In this guest blog post John Carr, a leading expert on pornography provides insights into the review of UK Obscenity Law around sexual imagery on the Internet. The original can be seen on John’s Desiderata blog. It builds on his previous post on Age Verification and the Digital Economy Act.
A review of UK obscenity law
The Crown Prosecution Service has announced a review of the guidance it issues to prosecutors concerning obscene materials. It closes on 17th October 2018.
This could be a great opportunity to correct a number of anomalies which have arisen since, and been magnified by, the arrival of the internet. Ditto in respect of the operation of those bits of the Digital Economy Act 2017 which address commercial porn sites.
Under the Digital Economy Act’s provisions on commercial pornography sites, qualifying commercial porn sites must do two things:
- Make sure they have a robust age verification (AV) solution in place.
- Make sure that, even behind the age gateway, there is no “extreme pornography”. If you click the link you will see this category was established under earlier legislation.
The privacy and competition laws also matter.
All web sites must comply with our privacy laws and our competition laws. So while these are not specific to porn sites they have an obvious significance in this context.
The role of the Regulator
The regulator/enforcer for the Digital Economy Act in relation to porn sites is the British Board of Film Classification (BBFC). They have no direct locus in respect of enforcing the privacy and competition laws although, for example, as they investigate and determine whether or not particular AV solutions are working well enough to keep kids out. I imagine the BBFC is unlikely to approve a solution that is known to break privacy or competition rules so, to that extent, they are indirectly involved.
When the Digital Economy Act was going through Parliament the Government acknowledged that the definition of “extreme pornography” was not wholly satisfactory. In fact, as I recall, initially they also included a proposal to create a new and extra class of “prohibited material” which they later withdrew. Unusual, but not unheard of.
They promised they would revisit the issue of definitions. Once the Bill had got underway the constraints imposed by the Parliamentary timetable meant it was impossible to open up a wider consideration of matters of this kind. If people had insisted the risk was we would have lost everything in the Bill on porn sites.
Enter the CPS
We also said at the time, and the Government appeared to accept, that the CPS had to do the same with its (outdated) guidance to prosecutors in respect of obscenity laws. But the Government is always reluctant to instruct the CPS to do anything so we had to wait until the CPS decided to do this in its own good time. Well now it has.

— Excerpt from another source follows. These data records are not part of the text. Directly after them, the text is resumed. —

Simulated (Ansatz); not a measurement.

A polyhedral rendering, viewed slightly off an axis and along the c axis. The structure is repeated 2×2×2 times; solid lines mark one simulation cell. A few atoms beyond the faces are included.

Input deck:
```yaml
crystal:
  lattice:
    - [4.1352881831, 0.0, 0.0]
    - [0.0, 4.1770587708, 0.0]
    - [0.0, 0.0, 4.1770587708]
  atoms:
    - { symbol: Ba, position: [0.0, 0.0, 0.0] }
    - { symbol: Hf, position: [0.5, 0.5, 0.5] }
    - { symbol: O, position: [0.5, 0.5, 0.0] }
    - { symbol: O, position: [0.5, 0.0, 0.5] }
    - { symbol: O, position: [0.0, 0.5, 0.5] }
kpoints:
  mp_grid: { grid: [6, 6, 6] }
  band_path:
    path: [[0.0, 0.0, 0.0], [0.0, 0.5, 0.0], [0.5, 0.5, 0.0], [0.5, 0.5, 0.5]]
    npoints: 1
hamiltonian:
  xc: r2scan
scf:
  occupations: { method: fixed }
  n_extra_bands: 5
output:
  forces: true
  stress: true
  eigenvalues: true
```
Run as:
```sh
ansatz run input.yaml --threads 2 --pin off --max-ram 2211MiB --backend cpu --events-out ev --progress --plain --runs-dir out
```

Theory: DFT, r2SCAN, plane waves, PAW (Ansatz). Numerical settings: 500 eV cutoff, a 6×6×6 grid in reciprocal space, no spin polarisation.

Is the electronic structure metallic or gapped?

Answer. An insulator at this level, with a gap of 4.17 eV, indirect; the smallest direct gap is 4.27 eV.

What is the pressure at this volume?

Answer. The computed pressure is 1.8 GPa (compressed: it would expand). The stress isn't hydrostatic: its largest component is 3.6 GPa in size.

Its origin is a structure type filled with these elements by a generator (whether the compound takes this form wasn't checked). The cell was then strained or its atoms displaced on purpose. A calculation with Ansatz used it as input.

The Government reminded us that, AV or not, there should be no illegal material of any kind on any web site. The Digital Economy Act did not create a licence to publish illegal material as long as it was behind an age gate. This is why the CPS guidelines matter. OK they are not “the law” as such, but they are extremely important in shaping practice and a review of this kind can act as a spur to legislative change.
Not sure whether or to what extent this CPS review obviates the need for or will count as the “extreme pornography” review the Government promised. I suspect it won’t entirely, but we shall see.
One of several things we didn’t like about the definition of “extreme pornography” is that highly sexualised Manga images featuring very young people were clearly excluded. Could the CPS review correct that? Maybe. Maybe not.